The Bayonne City Council saw an outcry of support for former High School Head Football Coach Dwayne Williams, who did not get his contract renewed by the board of education at the end of last year following a brawl on the field at the end of October.
By Daniel Ulloa/Hudson County View
Abraham Mitchell spoke in Williams’ favor, noting he was the first African American in that position.
“Coach Williams has made a difference in their lives. They can relate to him,” he said.
Council President Sharon Ashe-Nadrowski, a declared mayoral challenger, noted she attended the board of education meeting in December as well as that the council is not privy to any further information than the public..
“We didn’t receive any report or information from the board of education. They’re not allowed to. It’s a separate entity,” she explained.
Elijah Ortiz said many who see football as their only way to a better life looked up to Williams, asking about what happened with the security hired for the October 29th game against Barringer High School where fights broke out.

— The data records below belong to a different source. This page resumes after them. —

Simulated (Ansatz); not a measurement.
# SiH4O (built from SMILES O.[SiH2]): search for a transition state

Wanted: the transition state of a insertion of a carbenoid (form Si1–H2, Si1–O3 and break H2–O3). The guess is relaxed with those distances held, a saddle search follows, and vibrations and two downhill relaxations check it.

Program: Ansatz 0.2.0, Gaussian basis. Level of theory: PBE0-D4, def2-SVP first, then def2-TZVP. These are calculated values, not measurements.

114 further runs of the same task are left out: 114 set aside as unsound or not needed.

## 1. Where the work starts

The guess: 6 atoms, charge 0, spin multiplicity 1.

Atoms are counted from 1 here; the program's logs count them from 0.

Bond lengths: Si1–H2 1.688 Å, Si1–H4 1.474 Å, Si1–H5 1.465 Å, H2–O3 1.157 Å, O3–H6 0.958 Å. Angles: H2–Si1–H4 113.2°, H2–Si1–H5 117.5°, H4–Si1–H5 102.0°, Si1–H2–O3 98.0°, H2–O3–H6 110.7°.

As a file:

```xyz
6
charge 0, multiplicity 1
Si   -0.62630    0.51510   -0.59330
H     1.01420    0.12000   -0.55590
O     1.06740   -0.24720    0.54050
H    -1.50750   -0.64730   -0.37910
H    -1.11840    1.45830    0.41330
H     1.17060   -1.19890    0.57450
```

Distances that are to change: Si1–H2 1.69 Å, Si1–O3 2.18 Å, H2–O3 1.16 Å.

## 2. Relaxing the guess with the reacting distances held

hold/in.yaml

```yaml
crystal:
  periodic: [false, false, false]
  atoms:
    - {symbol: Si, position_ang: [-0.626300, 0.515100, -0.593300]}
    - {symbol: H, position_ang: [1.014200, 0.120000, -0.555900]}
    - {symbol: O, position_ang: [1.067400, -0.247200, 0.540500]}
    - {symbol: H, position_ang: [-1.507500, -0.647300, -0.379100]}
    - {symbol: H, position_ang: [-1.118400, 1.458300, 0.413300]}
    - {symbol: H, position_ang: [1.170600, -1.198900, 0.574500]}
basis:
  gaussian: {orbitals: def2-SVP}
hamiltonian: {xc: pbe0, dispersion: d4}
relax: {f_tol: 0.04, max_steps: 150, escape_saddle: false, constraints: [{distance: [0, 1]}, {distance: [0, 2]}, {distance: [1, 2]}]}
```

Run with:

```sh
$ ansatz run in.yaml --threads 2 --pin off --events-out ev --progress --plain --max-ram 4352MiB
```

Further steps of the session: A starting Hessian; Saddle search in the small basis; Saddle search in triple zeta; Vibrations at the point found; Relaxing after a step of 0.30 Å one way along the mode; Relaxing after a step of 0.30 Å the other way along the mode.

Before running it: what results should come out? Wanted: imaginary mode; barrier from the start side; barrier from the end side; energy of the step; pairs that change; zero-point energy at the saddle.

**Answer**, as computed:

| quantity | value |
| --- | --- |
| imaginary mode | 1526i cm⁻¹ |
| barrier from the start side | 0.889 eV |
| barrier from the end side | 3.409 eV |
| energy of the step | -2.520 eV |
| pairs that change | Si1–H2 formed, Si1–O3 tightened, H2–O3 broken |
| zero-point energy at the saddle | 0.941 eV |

“We don’t have that control. We can certainly ask questions,” Nadrowski replied.
“I am going to try to inquire and find out,” added 3rd Ward Councilman Gary La Pelusa said.
Nevertheless, several others continued to talk up Williams, who was a standout player in high school and college.
“One fight does not define this man … You guys have the power to give this man the opportunity he deserves,” stated Gerald Baker.
“I’m absolutely impressed regarding the many speakers in favor of Williams. The council meetings get all the attention and the school board meetings do not,” added 1st Ward Councilman Neil Carroll.
La Pelusa again noted that the school board doesn’t answer to the council and that they therefore have no involvement in personnel decisions.
“No coach has helped me the way Coach Williams has. It’s not fair to the kids that we get new coaches every season. He cares about the youth and our future,” said Javonne Stevens, who noted that Williams was only hired last summer.
Additionally, Chuck Waldron said he represented the High School Football Players Alumni Association. He asked what Bayonne Mayor Jimmy Davis thought of the issue and the council said they could not speak on his behalf.
“I don’t think this passes the smell test … Although some of the players were punished for what they did in the fights, not one coach was reprimanded or fired. If that’s the reasoning, it shouldn’t be,” he argued.
Waldron also claimed that Barringer’s coach admitted his team started the fight, using a helmet as a weapon against younger players.
“Dwayne is a great coach: he has an amazing resume,” he said, receiving a great deal of applause from others as he walked away from the podium.
Sean Hill said he has coached youth football in Bayonne for 27 years and was in contact with Williams for most of that time, claiming he was set up for failure.
“His whole dream was coming back to here. From day one they had him walking on eggshells. They never wanted Dwayne on the job The security for Bayonne High School was non-existent because the head of security wasn’t there. What has been done here has been an injustice,” Hill exclaimed.
He also claimed a baseball coach should be in trouble for worse situations, one of which involved a gun.
“Dwayne is the right person for the job. Somebody doesn’t want Dwayne there,” chimed in Gary Gustavo.
Councilman-at-Large Juan Perez commended the passion of Williams’ supporters.
“I think you kids did a great job. I’m inquiring also,” adding that he would make several calls about the situation to applause from the room.
At the December 21st BOE meeting, counsel said they were accepting the recommendations of the Super Football Conference report on the incident, though an attorney for Williams said the report didn’t recommend his termination.